Determining Stellar Masses

Note: If you feel uncomfortable with working with fractions, variables, or exponents you should review the following tutorials before working through this tutorial:

Sections

Introduction

Kepler’s total mass equation

\[m_\text{total, Sun} = m_\text{1, Sun} + m_\text{2, Sun} = \frac{a_\text{au}^3}{P_\text{y}^2}\quad[\text{Eq. (15.6)}]\]

Kepler’s total mass equation [Eq. (15.6)] is a rewritten version of Equation (5.10) on p. 174 that is solved for total mass, and \(M_\text{Sun}\) and \(m_\text{Sun}\) are placed by \(m_\text{1, Sun}\) and \(m_\text{2, Sun}\), respectively. The notational changes were only made so that the masses are consistent with the masses in Equations (15.7)-(15.10). The semimajor axis, \(a_\text{au}\), is the sum of the semimajor axes of the two objects orbiting their mutual center of mass, as described by Equation (15.8) seen in the next section of this tutorial. This mean that Equation (15.6) could also be written as \[m_\text{total, Sun} = m_\text{1, Sun} + m_\text{2, Sun} = \frac{(a_\text{1, au} + a_\text{2, au})^3}{P_\text{y}^2}\quad[\text{Eq. (15.6) modified}]\].

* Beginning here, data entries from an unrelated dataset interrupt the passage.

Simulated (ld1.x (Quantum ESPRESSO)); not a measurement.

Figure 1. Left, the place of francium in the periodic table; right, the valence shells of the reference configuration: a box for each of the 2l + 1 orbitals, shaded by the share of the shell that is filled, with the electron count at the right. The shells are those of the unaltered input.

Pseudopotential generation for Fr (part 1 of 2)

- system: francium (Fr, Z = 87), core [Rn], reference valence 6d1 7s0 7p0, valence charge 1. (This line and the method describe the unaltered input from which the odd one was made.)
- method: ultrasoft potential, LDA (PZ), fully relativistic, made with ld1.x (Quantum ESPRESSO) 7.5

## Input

Kepler’s total mass equation provides one piece of information that allows astronomers to determine individual masses of two orbiting objects such as two stars in a binary star system. The equation also works for moons orbiting planets, asteroids orbiting other asteroids, or planets, asteroids, or comets orbiting the Sun. The equation even works for stars orbiting the centers of galaxies or two galaxies orbiting one another. This is an example of the universality of physical laws (they work everywhere and for all time).

Center of mass and determining individual masses

\[m_1\,a_1 = m_2\,a_2\quad\text{[Eq. (15.7)]}\quad\quad a=a_1+a_2\quad\text{[Eq. (15.8)]}\]

\[m_\text{1, Sun} = \left(\frac{a_2}{a}\right)\times m_\text{total, Sun}\quad\text{[Eq. (15.9)]}\quad\quad m_\text{2, Sun} = \left(\frac{a_1}{a}\right)\times m_\text{total, Sun}\quad\text{[Eq. (15.10)]}\]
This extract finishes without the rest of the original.